Fruit and vegetable growers are under intense pressure to reduce their reliance on heavy pesticides these days, says Chen. “Growers around the world tell us that they want solutions that are good for their farms as well as the environment.”
Chen says pesticides bans and and an increase in pesticide resistance are just one part of the challenging situation facing fruit and vegetable growers. As Chen explains, “these insects…attacking crops have seen the same chemistry over time.” They’re becoming increasingly resistant to certain overused pesticides, so CropCoat can serve as a new alternative in a grower’s pest management strategy.
Wilbur says minimizing health impacts for farmworkers is especially important to Wilbur-Ellis. “We’re able to now bring them a product that is as effective or more effective than an insecticide but [also] increases worker safety. That’s a tremendous deal for Wilbur-Ellis and our shareholders,” he says.
The product was first tested on tropical crops like cocoa and coffee. In Indonesia, for example, the product has been tested on cocoa in particular for several years. “It’s a crop where the pest persistence has really increased [and] many of the traditional treatments are no longer effective. [But] growers…are seeing some very large improvements when they use our technology.”

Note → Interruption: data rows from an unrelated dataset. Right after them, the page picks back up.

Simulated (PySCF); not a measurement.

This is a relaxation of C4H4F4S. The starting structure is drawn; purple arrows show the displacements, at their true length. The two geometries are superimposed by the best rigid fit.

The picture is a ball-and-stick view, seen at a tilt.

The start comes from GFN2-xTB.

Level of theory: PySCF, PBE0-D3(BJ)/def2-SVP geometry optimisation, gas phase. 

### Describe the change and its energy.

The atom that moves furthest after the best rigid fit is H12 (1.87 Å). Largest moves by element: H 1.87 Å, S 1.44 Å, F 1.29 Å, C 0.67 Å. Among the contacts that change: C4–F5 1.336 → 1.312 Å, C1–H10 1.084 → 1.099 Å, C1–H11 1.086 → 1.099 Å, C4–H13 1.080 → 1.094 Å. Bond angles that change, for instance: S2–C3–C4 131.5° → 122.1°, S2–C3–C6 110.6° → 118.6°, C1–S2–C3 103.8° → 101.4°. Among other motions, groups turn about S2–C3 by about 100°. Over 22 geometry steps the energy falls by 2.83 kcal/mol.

The investment from Cavallo Ventures will enable the company to conduct more trials of the technology in the future. The company hopes to expands its trials into the United States, particularly in crops like leafy greens and strawberries. It’s also looking for new trial partners in Latin America.
“We’re glad to be able to back the Crop Enhancement team as they develop innovative solutions to long-standing challenges in production agriculture,” says Mike Wilbur. “Their unique approach addresses trends in the food and ag industry calling for products that are more sustainable and friendlier for growers, their farms and the global ecosystem.”